Divorce generally causes tax issues — especially when the couple has children. One common issue that comes up is determining which parent is allowed to claim a child's dependent exemption deduction and other child-related tax breaks. Two U.S. Tax Court decisions provide reminders about when noncustodial parents are allowed to claim the write-offs.
Before we cover the decisions, let's review the rules for the most-common child-related deductions and credits.
After a divorce, a child is generally treated as belonging for most federal income tax purposes to the parent who has custody for the greater part of the year. That parent is called the custodial parent. The other parent is called the noncustodial parent. So under the general rule, for example, only the custodial parent can claim the dependent exemption deduction for a child.

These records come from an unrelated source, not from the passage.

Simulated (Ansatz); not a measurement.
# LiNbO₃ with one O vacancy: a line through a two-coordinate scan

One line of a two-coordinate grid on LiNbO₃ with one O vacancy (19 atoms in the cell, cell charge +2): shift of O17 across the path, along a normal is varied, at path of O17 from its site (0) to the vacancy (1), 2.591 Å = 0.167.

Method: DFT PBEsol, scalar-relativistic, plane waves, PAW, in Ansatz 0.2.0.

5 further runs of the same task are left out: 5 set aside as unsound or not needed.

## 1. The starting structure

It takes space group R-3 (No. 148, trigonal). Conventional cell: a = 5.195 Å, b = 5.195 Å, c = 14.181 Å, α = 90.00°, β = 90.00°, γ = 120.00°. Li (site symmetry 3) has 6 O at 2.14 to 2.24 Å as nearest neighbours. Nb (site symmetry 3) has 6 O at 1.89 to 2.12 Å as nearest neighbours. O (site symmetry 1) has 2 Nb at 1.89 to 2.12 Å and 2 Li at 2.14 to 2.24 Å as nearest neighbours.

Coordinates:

An exception to the preceding general rule allows the custodial parent to release to the noncustodial parent the right to claim the designated child as a dependent. Making this concession doesn't help the custodial parent's tax situation, but may be a necessary part of settling the divorce. Let's call this exception to the general rule the noncustodial parent rule. As you will see, it's an important tax-saving provision for noncustodial parents.
Under the noncustodial parent rule, the designated child is treated as a qualifying child of the noncustodial parent if all the following requirements are met:
Support Requirement. More than half the child's support for the year must be provided by one or both parents.
Divorced or Separated Requirement. The parents must be divorced or separated under a written agreement at the end of the year or have lived apart during the last six months of the year.
Custody Requirement. The child must be in the custody of one or both parents for more than half the year.
Written Declaration Requirement - The custodial parent must sign a written declaration releasing to the noncustodial parent the right to claim the designated child as a dependent for the year. The only sure-fire way to meet this requirement is to have the custodial parent sign IRS Form 8332, Release/Revocation of Release of Claim to Exemption for Child by Custodial Parent. The release can be for one year, for designated years, or for all years.
The noncustodial parent must then attach a copy of the signed Form 8332 to his or her Form 1040. Alternatively, the noncustodial parent can attach to his or her return a statement that "conforms to the substance" of Form 8332. However the conforms-to-the-substance standard is open to interpretation, which is not in the best interest of the noncustodial parent.
Key Point: The noncustodial parent should always, if at all possible, have the custodial parent sign off on a Form 8332 in conjunction with signing off on other divorce documents.
When all the preceding requirements are met, the noncustodial parent is eligible for the valuable tax breaks listed below with respect to the designated child. Correspondingly, the custodial parent is ineligible.
The Dependency Exemption Deduction, which is $4,150 for 2018 (up from $4,050 in 2017).
The Child Tax Credit, which is $1,000 for each eligible child (subject to phase-out for higher-income parents).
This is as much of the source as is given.